AN EX-Luftwaffe pilot has come to the North-East with a message of reconciliation.

Former German bomber pilot Heinz Mollenbrok, 80, told young air cadets at Redcar that the key to the future was friendship and cooperation with other countries.

The pensioner forged links with the area following the discovery a couple of years ago of the wreckage of a downed Dornier bomber at South Bank - and in it, the remains of one of the air crew, gunner Heinrich Richter.

The retired farmer attended Herr Richter's funeral at Thornaby Cemetery which he last night recalled as a "unique and wonderful act of reconciliation".

The two Germans had served in the same flight group based in Holland. Heinz was shot down while carrying out bombing raids on Battle of Britain airfields in the South-East, in August 1940. He has kept in touch with the family who still run the Kent farm where he landed and who tended to his wounds. Now he has traced the Hurricane pilot, "Taffy" Higginson, who shot him down.

That gesture has won him a VIP place at this month's Royal International Air Tattoo to commemorate the 60th anniversary of the Battle of Britain.

A television documentary is also being made about the old man's dogged quest to find and shake the hand of Battle of Britain Ace "Taffy" Frederick William Higginson.

Herr Mollenbrok said: "There must be cooperation and reconciliation in Europe. This is so that those young men from both sides did not lose their lives in vain."

He added: "I think members of the younger generation should make more exchanges. There should be more exchanges between schools.''

He said he told the Redcar air cadets "they should visit Germany to learn that we also have a wonderful country, and to meet people".

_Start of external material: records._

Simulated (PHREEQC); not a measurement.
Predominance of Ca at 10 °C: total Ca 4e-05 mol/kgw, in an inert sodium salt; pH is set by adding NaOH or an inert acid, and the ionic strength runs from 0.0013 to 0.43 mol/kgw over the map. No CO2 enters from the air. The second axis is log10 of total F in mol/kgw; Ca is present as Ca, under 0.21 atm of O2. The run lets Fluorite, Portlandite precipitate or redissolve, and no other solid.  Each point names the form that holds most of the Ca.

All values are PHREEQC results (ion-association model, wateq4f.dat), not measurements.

Going to the Tattoo as his guest is his friend, respected Teesside wartime aviation historian Bill Norman from Guisborough. Bill said: "I have the highest regard for him because of the fact he is reaching out across the sea to former adversaries. It is his mission to establish reconciliation between Britons and Germans. His message has always been that the war was a great mistake. It should never have happened and should never be allowed to happen again.